One of the most formidable military infantries from the Middle Ages was the Swiss pikemen. Despite being a small contingent with little in the way of weaponry, these soldiers defeated their opponents with speed and ingenuity. They were both feared and respected across Europe, and they brought warfare back to the people, as opposed to the nobility who had taken it for themselves.
Living outside of noble rule
The origin of the Swiss pikemen dates back to the 1300s, when Switzerland split from the Holy Roman Empire. Its cantons declared the Swiss Confederacy, wherein each person was free to live outside the rule of an overarching leader. At the time, they were the only European enclave to have such a distinction.
The split angered Leopold I, Duke of Austria. In 1315, he sent the Hapsburg Army into Switzerland to force the cantons to return to the Empire. He thought it an easy victory, as the Swiss were peasants without much in the way of armor or weaponry. However, he was greatly mistaken.
On November 15, 1315, the peasants of Schwyz, Uri, and Unterwalden attacked Leopold’s army, charging toward them with pikes. This tactic made up for their lack of defense. Their resulting victory allowed for the consolidation of the three cantons, which would form the core of the Swiss Confederacy.
The attack, known as the Battle of Morgarten, is credited with changing the way warfare was fought during the Middle Ages. It also allowed the Swiss to begin making a name for themselves as the fiercest fighters in Europe.
The Battle of Arbedo
The Swiss would go on to use pikes alongside other weaponry during battle throughout the 14th century, including during the Battle of Sempach on July 1386 against Leopold III, Duke of Austria. However, they didn’t opt to make pikes their weapon of choice until the 1422 Battle of Arbedo against the Milanese.
The Swiss were outnumbered five-to-one. After several advances, the Milanese dismounted, held their lances like spears, and charged toward the Swiss contingent, which had formed a defensive circle. The lances outreached the halberds used by the Swiss, and the result was a victory for the Duchy of Milan.
In the battle’s aftermath, it was decided the halberdiers would guard the banners and dispatch any enemy forces that broke through the preliminary pike infantry. The overall formation would start with the vanguard (vorhut), followed by the body (gewaltshaufen) and the rearguard (nachhut).
The Swiss pikemen
The force consisted of approximately 8,000 men. Each column in the formation was interspersed with pikemen, with halberdiers and double-handed swordsmen at the center. The contingent was covered by crossbowmen and hand-gunners, who did the double-duty of distracting the enemy’s artillery and protecting against attack.
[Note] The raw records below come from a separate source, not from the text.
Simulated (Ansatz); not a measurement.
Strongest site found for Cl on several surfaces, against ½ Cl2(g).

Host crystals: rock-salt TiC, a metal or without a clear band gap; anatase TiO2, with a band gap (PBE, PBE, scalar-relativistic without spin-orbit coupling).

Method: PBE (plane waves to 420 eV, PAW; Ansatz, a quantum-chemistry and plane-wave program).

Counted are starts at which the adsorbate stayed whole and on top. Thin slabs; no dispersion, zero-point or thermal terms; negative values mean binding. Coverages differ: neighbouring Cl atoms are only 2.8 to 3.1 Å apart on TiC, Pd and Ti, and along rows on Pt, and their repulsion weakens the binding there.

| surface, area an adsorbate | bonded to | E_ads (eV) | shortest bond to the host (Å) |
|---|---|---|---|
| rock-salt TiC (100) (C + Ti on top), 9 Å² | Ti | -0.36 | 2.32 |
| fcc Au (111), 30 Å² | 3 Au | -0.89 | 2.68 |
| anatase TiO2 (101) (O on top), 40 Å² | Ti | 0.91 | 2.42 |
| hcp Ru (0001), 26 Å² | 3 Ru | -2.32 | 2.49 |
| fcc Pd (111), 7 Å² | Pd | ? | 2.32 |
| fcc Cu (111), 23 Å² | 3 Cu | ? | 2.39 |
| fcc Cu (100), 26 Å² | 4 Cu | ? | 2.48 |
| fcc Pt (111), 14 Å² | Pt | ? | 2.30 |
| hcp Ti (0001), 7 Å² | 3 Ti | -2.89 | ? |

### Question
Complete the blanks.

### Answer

These formations provided support for the entire infantry, in case one column fell to enemy fire. If they needed to stop for any reason, the columns quickly converted into a hedgehog formation, creating a compact square of pikes before charging forward.
If the enemy didn’t back down, the pikemen were positioned to attack and break their lines. They were an impenetrable wall no one could overcome, similar to the Hoplite shield of Ancient Greece. Using their swords and daggers, they would then work to overwhelm their opponents and win the battle.
Success in battle
The key to victory for the Swiss was to constantly advance, regardless of what they faced along the way. This method afforded them many victories. They saw two successes against the Burgundians and many against the Holy Roman Empire. The most notable was the aforementioned Battle of Sempach, which led the Hapsburg Dynasty to sign a 50-year peace treaty with the Swiss Confederacy.
In August 1444, the Hapsburgs again tried to assert their dominance. The emperor teamed up with King Louis XI of France, who sent 30,000 men into Switzerland. The army ran into a unit of between 1,200 and 1,600 pikemen. While Louis won the battle, he called off the invasion, retreated back to France, and made an alliance with the Confederacy.
The way in which the Swiss pikemen attacked was incredibly brutal and without mercy. While much of their success is attributed to this, it’s also the result of their use of land. Swiss generals would use their knowledge of the terrain to their advantage, allowing them to surprise enemies. This often meant rolling boulders down hills in a surprise attack, before charging in on foot.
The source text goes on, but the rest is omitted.